For the rest of MozFest we left that board up there, next to a table with bits of papers and pens for people to feel free to add their bit. More clarity emerged.
If we can really reduce the description of the objects and the actions to these simple sets, then solving the training problem becomes easier. It is no longer entangled into discipline-specific details and nuances – there is a common ground that we can leverage on. And, if so, then mapping to a curriculum is easier – there is a generalisation to be made that we can exploit to make it happen.

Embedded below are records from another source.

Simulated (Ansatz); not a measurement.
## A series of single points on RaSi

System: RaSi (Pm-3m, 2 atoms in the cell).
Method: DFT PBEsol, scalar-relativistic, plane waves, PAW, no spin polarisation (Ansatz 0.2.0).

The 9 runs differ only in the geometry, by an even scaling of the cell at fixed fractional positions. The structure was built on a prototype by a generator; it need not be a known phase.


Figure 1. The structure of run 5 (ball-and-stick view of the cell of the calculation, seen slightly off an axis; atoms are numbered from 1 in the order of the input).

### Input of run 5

There was a number of researchers at MozFest, but the contributions to the board were not limited to them. MozFest also captures a rather unique crowd, most of which are quite happy to being pushed outside the box (or people who never saw the box in the first place).
Would this vision work on the mainstream university academic?
I am grateful to Mozilla Science Lab for the opportunity to go to London and to Kaitlin Thaney for pairing me with such a great partner in crime. I also cannot thank Billy enough for challenging my thinking the way he did. It was an eye opening experience. I flew around the world back to Auckland with a new mission: to find out what that board would look like if you packed the room with seasoned, mainstream academics.
And so I did.
Let’s start with some history.
Hamilton. 2014. NZ eResearch Symposium.
Kaitlin Thaney from the Mozilla Science Lab had accepted the invitation to fly to the other side of the world to speak at the Symposium. It was great to have her here in NZ. We had plenty of opportunities to speak about open and reproducible science, and of course, the great work that Software Carpentry was doing.
I had taken a version of software carpentry in a previous NZ eResearch Symposium. I was impressed. I went back to the lab filled with enthusiasm about getting those skills to work, signed up to Roger Peng’s MOOC, and got going. After finishing the MOOC I decided to give my newly acquired skills a go on some of my data, but didn’t get too far – I kept coming into stumbling blocks, and there was no one around that I could really talk to. I then contacted my colleague Andy Moiseff at UCONN. I knew he had a set of data that would be ideal for what I was trying to learn. Andy also had offered a programming course at UCONN when I was a PhD student in the very early 90’s (yes, last century). He is also probably the best teacher I have ever had, and has been an incredible mentor to me. I suggested that I would try to write in R a solution to the analysis if he was happy to help me overcome my stumbling blocks. He agreed. And so I started trying to get onto that.
It all went well on the basics, but as soon as things got a bit more complex, I found it hard to keep going. And then the teaching semester started, and with that I also lost the ability to stick to the learning on a consistent basis. And so that attempt slowly disappeared from the workflow.
In Hamilton, I related this to Kaitlin – I was frustrated. It was not for lack of wanting. But there was something that was missing in my ability to move forward. While the interactions with Andy were always encouraging and rewarding they were too asynchronous to keep a good momentum going. I was needing the social context of learning.
So, having biscuits over morning tea at the conference in 2014 with Kaitlin, Nick Jones and Cameron McLean, we asked: What would Software Carpentry look like if it was a semester course? If it let learners work, with peers, on their own research problems, with more time to practice the skills and reflect on the learning and how it applied to each learner’s context?
This is how this started.
Soon after this exchange, we proposed to explore this at MozFest. I am grateful to Mozilla Science Lab for supporting me to fly to London and for pairing me up with Billy Meinke (then at Creative Commons HQ) to run a session there.
At MozFest we learned a lot. Working with Billy was more than awesome. There are those occasions that make me change the way I look at things – and this was one of those. But more on that later.
Forward to Auckland 2016. We are now running a pilot of this original concept as a credit earning course for students at the University of Auckland (MEDSCI 736).
This is the first of a series of posts that will describe how we got here, what helped us get here and the obstacles we encountered along the way. There is a long list of names to come of people that have made this possible. But before that, I want to start here thanking Kaitlin, Nick, Billy and Cameron who encouraged me to ‘do something’.